Chapter Eighteen
1–7. The danger threatening Ethiopia and the salvation of Ethiopia.
Isa 18:1-7. As if foreseeing impending danger, the Ethiopians send envoys to Judea for the conclusion of a defensive alliance, but the prophet advises his fellow citizens to send these envoys back. The Assyrians – whom the prophet means by the enemies of Ethiopia – will humble this mighty people, although they themselves will be struck by God at the moment of the highest tension of their military activity. This latter circumstance will cause the Ethiopians to recognize the power of the true God.
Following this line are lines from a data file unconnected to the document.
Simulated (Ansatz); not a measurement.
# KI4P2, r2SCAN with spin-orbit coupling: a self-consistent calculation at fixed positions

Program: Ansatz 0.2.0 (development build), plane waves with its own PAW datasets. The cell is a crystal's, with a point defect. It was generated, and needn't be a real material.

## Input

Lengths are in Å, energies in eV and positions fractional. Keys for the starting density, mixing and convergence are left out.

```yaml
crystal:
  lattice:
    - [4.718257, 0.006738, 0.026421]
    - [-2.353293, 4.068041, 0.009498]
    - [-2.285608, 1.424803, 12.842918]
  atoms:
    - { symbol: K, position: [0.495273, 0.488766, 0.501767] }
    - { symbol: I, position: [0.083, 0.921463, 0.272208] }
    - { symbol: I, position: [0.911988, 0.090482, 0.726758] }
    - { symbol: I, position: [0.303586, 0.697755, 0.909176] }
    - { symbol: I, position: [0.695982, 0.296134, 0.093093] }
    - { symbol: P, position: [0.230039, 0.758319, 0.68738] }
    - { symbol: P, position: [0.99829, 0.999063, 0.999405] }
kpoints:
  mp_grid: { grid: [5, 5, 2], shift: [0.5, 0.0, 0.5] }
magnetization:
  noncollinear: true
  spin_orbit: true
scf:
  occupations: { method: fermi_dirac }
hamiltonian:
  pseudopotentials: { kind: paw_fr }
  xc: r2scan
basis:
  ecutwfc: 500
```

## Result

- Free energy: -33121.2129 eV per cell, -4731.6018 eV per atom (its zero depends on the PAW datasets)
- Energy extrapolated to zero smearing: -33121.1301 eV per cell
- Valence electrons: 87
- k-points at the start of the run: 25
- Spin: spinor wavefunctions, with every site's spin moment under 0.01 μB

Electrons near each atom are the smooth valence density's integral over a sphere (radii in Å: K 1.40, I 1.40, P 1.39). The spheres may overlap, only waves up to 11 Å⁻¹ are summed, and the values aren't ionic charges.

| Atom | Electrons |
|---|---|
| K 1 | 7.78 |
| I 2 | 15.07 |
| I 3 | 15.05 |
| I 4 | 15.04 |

Isaiah 18:1. Woe to the land of rustling wings beyond the rivers of Ethiopia, Isaiah 7:18. “Woe to the land.” In translation from the Hebrew text: “O, land filled with the sound of wings!” Ethiopia is so called because it always had very many flies. Especially famous is the fly called Tsetse, which the prophet hints at with the expression zilzal here (cf. Is.7:18). “Rivers of Ethiopia” – in Hebrew naharei chusch. Ethiopia or Cush (see Commentary, vol. 2, p. 514) was located south of Egypt. Its borders were rivers: the Nile, Astaboras, and Astapus. Therefore, to the prophet, an inhabitant of Palestine lying north of Egypt, Ethiopia appeared as a country lying beyond these rivers. The Ethiopian kings in the time of Isaiah conquered Upper Egypt and sought to subjugate even Lower Egypt, and then to extend their conquests to Asia, which necessarily meant they would come into conflict with Assyria.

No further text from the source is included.